Why I like Fall Out Boy, and this album in particular, is they manage to get away with saying things that I could never bring myself to say as a songwriter. (And I’ve tried my hand at the songwriting thing. What, you’ve never heard of Wait for Summer? North Jersey Emocore since 2005?) I wrote a story a few years ago about Craig Finn, the lead singer for the band the Hold Steady. Finn said, w/r/t songwriting, that he oftentimes invents characters and scenarios to write songs about. “No one thinks Quentin Tarantino kills people. The characters are a way for me to remove myself from [the songs] in some way, to tell a story that has a cinematic quality or a good story arc without people saying, ‘He’s crazy.’ Especially my mom.” This sounds brilliant on paper, but in practice it’s extremely difficult to pull off. The reason I’ve only written like, two and three-quarters songs is that there’s only so much compelling stuff that I can cull from my autobiography. I’m just a crummy inventor, as it were. And even when there is good stuff to write about, I’m often too timid to commit it to paper, let alone song.

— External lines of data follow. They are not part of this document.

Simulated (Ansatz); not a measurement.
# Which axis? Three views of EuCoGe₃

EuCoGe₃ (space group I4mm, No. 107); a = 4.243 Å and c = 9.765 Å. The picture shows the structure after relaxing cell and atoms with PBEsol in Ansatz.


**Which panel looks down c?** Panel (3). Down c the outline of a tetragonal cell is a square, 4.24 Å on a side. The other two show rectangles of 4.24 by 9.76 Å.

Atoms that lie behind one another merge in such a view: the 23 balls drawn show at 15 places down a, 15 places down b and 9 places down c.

All of this is to say, I’m not sure if the guys in Fall Out Boy practice Craig Finn’s technique, or if they’ve all just been fucked over really bad and don’t give a shit who knows, but hoo boy, are there some potent lines on this album. Just look at the track listing. You’ve got “Sending Postcards from a Plane Crash (Wish You Were Here).” You’ve got “Reinventing the Wheel to Run Myself Over.” And then you’ve got our signature track.
Signature track: “Tell that Mick He Just Made My List of Things to Do Today”
Hopefully my Irish American readers can get over the title of this one (it apparently comes from the movie Rushmore.) This particular video includes lyrics, which should drive the point home that this is an intense song. Like, the chorus: “Let’s play this game called ‘When You Catch Fire.’ / I wouldn’t piss to put you out.” Or, hell, the opening line: “Light that smoke, that one for giving up on me. / One just ’cause they’ll kill you sooner than my expectations.” There’s a strain of pop punk that’s moroseful and whiny, there’s a strain of pop punk that’s mushy, and there’s a strain of pop punk that’s just downright nasty. “Tell That Mick” is the archetypal example of that final strain.
Now, I wouldn’t say that I condone lighting people on fire, or wishing them to be in a horrible car accident, or anything like that. Maybe Pete Wentz does. Or maybe he’s just capable of imagining a situation where he feels that way. Either way, I’ve always been impressed with the courage it takes to write songs that really let loose with intense emotion, whether it be sorrow or longing or rage. I know for a fact that I’m not capable of opening up that much, or even making up a persona capable of opening up that much.
DD&U’s Eighth Favorite Album of the Decade
8 ) Straylight Run, Straylight Run (2004)
Now we’re getting into the nitty gritty. Straylight Run is a band formed by former members of Taking Back Sunday, frontman John Nolan and bassist Shaun Cooper. If you’re familiar with TBS, you’ll realize that these two bands couldn’t sound more dissimilar, and that’s a huge part of Straylight’s allure. Here, you’ve got a guy in John Nolan capable of screaming his larynx out on Taking Back Sunday’s Tell All Your Friends, but then weaving soft, soulful melodies on Straylight Run’s opening track, “The Perfect Ending.” Nolan isn’t the greatest technical vocalist, but the range that he can bring to a track more than makes up for it.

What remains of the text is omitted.